"THIS is a bonkers kind of night," said Joseph Arthur, right as he started the second half of his show Tuesday at the Roxy with his new band, the Lonely Astronauts.
And right he was.
That's a good thing, though -- something that's been all too rare in much of rock of late. And that seems to be the point of this latest venture from this former protege of Peter Gabriel known for his introspective, largely solo musical constructions that could at times be distancing.
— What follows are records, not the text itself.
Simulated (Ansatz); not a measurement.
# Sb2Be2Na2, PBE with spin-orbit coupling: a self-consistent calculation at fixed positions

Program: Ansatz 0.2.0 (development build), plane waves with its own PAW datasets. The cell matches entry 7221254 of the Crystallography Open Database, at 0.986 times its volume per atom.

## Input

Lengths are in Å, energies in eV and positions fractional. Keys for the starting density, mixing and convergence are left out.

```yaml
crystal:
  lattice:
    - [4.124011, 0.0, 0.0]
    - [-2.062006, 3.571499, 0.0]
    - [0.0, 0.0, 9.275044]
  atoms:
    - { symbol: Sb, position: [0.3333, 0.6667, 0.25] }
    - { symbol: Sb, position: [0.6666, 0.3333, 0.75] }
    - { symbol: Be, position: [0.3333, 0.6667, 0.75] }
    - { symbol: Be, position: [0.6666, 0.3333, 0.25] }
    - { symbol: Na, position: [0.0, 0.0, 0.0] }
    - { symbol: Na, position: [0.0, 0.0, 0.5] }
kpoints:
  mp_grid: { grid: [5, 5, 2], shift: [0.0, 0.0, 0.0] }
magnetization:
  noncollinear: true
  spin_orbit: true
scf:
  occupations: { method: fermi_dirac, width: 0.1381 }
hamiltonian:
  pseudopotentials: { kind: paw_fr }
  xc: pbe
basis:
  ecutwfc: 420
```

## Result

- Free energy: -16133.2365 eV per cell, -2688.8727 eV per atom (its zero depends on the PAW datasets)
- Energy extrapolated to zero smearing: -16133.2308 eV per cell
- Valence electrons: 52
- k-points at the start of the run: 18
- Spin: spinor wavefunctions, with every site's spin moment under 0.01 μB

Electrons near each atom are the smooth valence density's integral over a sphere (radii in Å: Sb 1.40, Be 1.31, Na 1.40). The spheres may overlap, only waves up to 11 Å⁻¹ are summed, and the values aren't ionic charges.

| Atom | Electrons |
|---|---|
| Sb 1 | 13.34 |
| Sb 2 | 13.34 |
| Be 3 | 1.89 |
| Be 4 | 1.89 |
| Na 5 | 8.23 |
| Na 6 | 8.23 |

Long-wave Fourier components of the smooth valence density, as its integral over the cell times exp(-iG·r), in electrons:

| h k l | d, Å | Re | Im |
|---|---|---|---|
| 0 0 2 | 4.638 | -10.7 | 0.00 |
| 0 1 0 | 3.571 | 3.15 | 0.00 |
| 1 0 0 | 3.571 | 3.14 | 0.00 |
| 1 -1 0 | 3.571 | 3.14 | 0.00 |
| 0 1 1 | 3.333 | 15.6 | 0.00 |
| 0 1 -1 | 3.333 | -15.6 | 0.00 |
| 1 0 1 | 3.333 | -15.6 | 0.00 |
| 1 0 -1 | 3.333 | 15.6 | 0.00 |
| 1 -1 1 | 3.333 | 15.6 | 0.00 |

With his crack band of accomplished-but-loose players, he's achieved a sense of onstage community that was always engaging. Even more than on the ensemble's recent, hastily recorded debut album, "Let's Just Be," the result was a sprawling mess, in the most delightful, playful way.
It was hard to miss the intent, with pointed allusions to some of the greats of the bonkers-sprawling-mess genre: There was David Bowie, whose glam glory infused the opening song, "Spacemen," not to mention the "Aladdin Sane" lightning bolt painted on lead guitarist Jennifer Turner's face, complementing her sometimes Mick Ronson-like playing. The Rolling Stones, circa the shambling "Beggars Banquet" period, shone through "Diamond Ring," with Arthur doing his best Mick Jagger falsetto twang. And Bob Dylan's Rolling Thunder Revue seemed a model for the offhand esprit de corps of the band, which also includes former Jayhawks guitarist Kraig Jarrett Johnson, bassist Sybil Buck and drummer Greg Wieczorek, supplemented by Jayhawks leader Gary Louris on a few songs.
The Lonely Astronauts is clearly the way to go for this talented explorer. He's made some terrific albums, but based on this show, maybe he should go back and redo everything with this crew. Now that would be bonkers.